The school district is generally barred by federal privacy rules from disclosing identifying information about the student’s status. But it is clear from the circumstances that the student is in ESE, or Exceptional Student Education.

“We do not have paraprofessionals assisting general education students,” a district spokesperson said. “They are assigned to our ESE students.” ESE, also referred to as special education, may include students who have profound emotional or behavioral difficulties, and for whom public schools often provides the most sustained and effective environment. It is inevitable that at times students will and do act out, and at times hurt the very people helping them.

Tuesday’s incident took place around 10 a.m. The student later explained that the staffer had taken his Nintendo game away, angering him.

Surveillance video of the incident, described in the student’s arrest report, shows the student running down a hallway after the paraprofessional (or teacher aide), and pushing her with such force that she was airborne for 6 to 7 feet before falling and seemingly losing consciousness. The student then kicked her, got on top of her and punched her in the body and in the back of her head “approximately 15 times.”
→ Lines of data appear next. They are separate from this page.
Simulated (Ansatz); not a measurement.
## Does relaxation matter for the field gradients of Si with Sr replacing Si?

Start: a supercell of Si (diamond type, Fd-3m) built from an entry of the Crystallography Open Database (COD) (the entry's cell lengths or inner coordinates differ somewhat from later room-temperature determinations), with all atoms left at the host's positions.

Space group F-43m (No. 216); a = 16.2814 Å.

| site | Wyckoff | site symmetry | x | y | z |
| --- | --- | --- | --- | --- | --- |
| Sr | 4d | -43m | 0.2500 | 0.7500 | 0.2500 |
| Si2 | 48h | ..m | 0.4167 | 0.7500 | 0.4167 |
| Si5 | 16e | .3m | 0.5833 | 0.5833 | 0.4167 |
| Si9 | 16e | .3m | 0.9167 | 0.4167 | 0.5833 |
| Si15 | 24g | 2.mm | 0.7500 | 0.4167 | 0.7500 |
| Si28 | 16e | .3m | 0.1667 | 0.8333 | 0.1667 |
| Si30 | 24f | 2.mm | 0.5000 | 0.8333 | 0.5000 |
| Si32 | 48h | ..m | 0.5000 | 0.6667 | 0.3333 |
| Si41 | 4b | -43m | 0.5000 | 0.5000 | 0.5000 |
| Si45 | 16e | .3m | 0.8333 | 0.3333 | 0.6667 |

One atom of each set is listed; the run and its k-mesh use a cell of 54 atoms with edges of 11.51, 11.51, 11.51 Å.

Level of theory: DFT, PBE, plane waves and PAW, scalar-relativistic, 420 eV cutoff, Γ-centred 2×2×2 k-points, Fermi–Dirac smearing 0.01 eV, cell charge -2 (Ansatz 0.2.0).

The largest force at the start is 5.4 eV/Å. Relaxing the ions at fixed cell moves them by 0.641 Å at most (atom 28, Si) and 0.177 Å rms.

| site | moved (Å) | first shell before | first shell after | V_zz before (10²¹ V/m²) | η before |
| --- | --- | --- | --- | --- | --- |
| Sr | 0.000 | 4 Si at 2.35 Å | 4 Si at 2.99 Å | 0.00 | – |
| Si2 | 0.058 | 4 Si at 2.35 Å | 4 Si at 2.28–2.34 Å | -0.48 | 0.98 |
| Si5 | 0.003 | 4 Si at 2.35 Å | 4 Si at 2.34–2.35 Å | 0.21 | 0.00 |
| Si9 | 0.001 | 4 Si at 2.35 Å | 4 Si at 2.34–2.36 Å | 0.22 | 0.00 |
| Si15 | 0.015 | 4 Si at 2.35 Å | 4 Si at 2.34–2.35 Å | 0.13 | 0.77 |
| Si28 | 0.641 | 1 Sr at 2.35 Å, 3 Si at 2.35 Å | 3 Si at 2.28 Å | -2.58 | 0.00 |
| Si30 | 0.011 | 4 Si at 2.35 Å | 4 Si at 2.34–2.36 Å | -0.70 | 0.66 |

The student is reported to be 6’6” and 270 pounds. He was eventually restrained by a dean. While a sheriff’s deputy was typing a report, with the student in the room, the student asked when he could go back to his group home. When the deputy told him he did not know, the student kicked the deputy’s desk, causing the deputy’s computer monitor to fall. A struggle ensued, involving two deputies and an assistant principal, to control the student.

In body cam footage released by the sheriff’s office, the student, who is compliant in that sequence, is heard saying–matter-of-factly–: “I don’t want to go to jail. I have more important places to be.” As he was walking past paramedics who were tending to the paraprofessional, the student “started to spit towards” her and “made comments that when he comes back, he is going to kill her.”